There is a difference between being a coach and doing coaching, just as there is a difference between being a pastor and doing the job of pastoring. I just finished up teaching an online class called Building a Dynamic Coaching Relationship with excellent, deep thinking students. During our last class, we discussed “What do you need to BE a great coach?” Much of coach training centers around how to DO coaching. This is a great conversation.

Here are four foundational characteristics of BEING a great coach.

A Great Coach Is Curious

A great coach is curious about people, how they think, how they react, how they manage their feelings, and how they take action.
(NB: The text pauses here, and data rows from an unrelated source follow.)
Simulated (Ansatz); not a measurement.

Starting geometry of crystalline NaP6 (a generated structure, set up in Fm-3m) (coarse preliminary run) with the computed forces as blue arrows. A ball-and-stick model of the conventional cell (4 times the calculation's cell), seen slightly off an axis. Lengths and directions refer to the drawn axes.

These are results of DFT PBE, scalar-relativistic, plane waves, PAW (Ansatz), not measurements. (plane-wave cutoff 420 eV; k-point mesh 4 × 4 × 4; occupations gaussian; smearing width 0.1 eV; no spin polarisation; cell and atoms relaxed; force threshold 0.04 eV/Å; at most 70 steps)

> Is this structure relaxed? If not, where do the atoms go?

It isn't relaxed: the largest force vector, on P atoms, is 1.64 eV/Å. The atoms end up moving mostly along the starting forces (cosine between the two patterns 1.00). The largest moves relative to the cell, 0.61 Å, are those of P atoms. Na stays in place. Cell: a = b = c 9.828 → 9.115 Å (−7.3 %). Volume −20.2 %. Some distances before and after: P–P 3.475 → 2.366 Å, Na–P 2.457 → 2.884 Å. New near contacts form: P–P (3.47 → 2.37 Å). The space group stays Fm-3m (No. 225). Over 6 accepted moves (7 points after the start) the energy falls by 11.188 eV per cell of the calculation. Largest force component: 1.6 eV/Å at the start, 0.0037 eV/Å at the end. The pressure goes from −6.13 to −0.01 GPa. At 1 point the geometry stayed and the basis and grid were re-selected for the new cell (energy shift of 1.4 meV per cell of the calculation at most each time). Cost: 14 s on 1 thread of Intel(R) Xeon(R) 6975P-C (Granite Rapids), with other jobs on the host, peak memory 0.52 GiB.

I got this trait from my mother. My favorite story about my mom happened when I was around 9 or 10 years old. We stopped at the grocery store. I stayed in the car because she said she would be real quick. I kept watch for her because I didn’t expect her to be long. People would walk in the store. People would walk out. People would walk in. People would walk out. Lots of people.

After 45 minutes, she came out. She had a small bag of groceries. I was a little irritated. What had taken so long? She said there was a line at the register. I burst out, “There was no line at the register. People went in. People came out. I had been paying attention!”

“OK, she admitted. I was talking to someone.” Who? I wondered. Who did she talk to for almost an hour? “I don’t know his name,” she admitted. “But he was really interesting!”

People are rarely held back by lack of a solution. People usually know what they need to do. They just can’t imagine themselves doing it. Something is holding them back. A curious coach wants to know what it is. A curious coach wonders if the client has been in this situation before. A curious coach wonders what the client’s hero would have done in this exact same situation. Heroes don’t hold back.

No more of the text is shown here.